How many criminals do you know personally? Most of us would answer “none” – but there is a worrying trend for fraudulent activity to be performed either by the “first” or “second” party rather than some remote, unknown third party.
First-party fraud is essentially where the consumer uses either their own or a completely synthetic (fabricated) identity and sets out with the specific objective of leveraging that identity to access credit funds without any intent of payment. This intent differentiates a first-party fraudster from someone who becomes unable or unwilling to pay because of credit distress. Most first-party fraudsters will disappear and avoid all efforts at ensuing track and trace.
Second-party fraud is essentially where the consumer knows and trusts the perpetrator: a spouse, a friend, a family member, a work colleague, etc. This relationship is why those in the industry use the oxymoron “friendly fraud.” Sometimes the consumer has intentionally given this person access to authentication credentials or payment instruments in the past because of a level of trust between them, never thinking that this same person would go on to abuse that access and trust.
How many of us, for example, share passwords with our nearest and dearest, or even provide the likes of a payment card and PIN number to someone we know, so that they can make a withdrawal for us or fulfil a purchase? This is far more common than you might think, especially when it comes to a spouse, a teenage son or daughter, or a personal assistant at work.
On other occasions, someone may just be familiar enough to use an account, without having been previously authorized or intentionally given personal passwords. Consider the child that knows where Mum or Dad keep their purse or wallet. Or the friend that knows their buddy’s regular and favorite password is a combination of their dog’s name and their post code.
For financial services institutions, first- and second-party abuse are especially challenging. Spotting and proving criminal intent, or broaching the subject of the consumer having been potentially duped by someone they know, is a risky business. Consumers will often be in shock and denial even when faced with an indelible audit trail, and can react angrily to any suggestion that they, or people they know and trust, were involved.
Consumers can also be wary of revealing their own actions and naivety: Imagine being asked by your bank, after a case of fraud, “Have you ever allowed someone to have access to your card, or written down or revealed your PIN number?” Instinctively, everyone says, “No, of course not” for fear of criticism or reprisal — in fact, many people do exactly that.
People subject to “friendly fraud” may also be unwilling to report the abuse to the authorities or to allow a prosecution, even when they acknowledge the crime has taken place. Some, depending upon where they find themselves on the grief curve, will even attribute blame and responsibility for the monetary loss to the bank, refusing to pay back anything that their nearest and dearest may have accessed and used.

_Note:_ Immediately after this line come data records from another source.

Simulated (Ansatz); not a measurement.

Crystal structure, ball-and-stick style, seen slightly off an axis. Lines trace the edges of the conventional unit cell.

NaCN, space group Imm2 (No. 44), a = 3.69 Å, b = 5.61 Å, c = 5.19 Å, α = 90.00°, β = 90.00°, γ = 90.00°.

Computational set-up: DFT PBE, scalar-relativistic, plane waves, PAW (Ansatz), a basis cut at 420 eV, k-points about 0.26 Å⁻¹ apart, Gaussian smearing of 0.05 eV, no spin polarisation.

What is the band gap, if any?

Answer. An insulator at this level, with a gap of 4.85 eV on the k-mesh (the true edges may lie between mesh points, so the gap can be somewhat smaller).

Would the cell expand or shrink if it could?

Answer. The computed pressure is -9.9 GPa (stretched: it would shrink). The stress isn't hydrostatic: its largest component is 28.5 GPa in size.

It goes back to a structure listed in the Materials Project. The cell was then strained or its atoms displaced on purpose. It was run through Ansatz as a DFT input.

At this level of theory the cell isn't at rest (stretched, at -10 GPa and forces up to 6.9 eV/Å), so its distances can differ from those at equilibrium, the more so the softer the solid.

As ever, the best defense here is advanced consumer education. There is a very good reason why financial instruments and authentication credentials should be treated as secret and “like cash,” even when we are dealing with those that we know and trust. In my years at a bank, dealing with the aftermath of marital disputes, I lost count of the number of occasions where an aggrieved and estranged partner sought to leverage past authorized access to both joint and sole accounts to inflict some financial pain. Reprisal is only one potential motive for fraud, and we would all do well to remember that.
As Don Corleone in The Godfather taught us, “Keep your friends close and your enemies closer.” In other words, be very aware of those who might cause you harm. It’s good advice – especially when the line between friends and enemies blurs.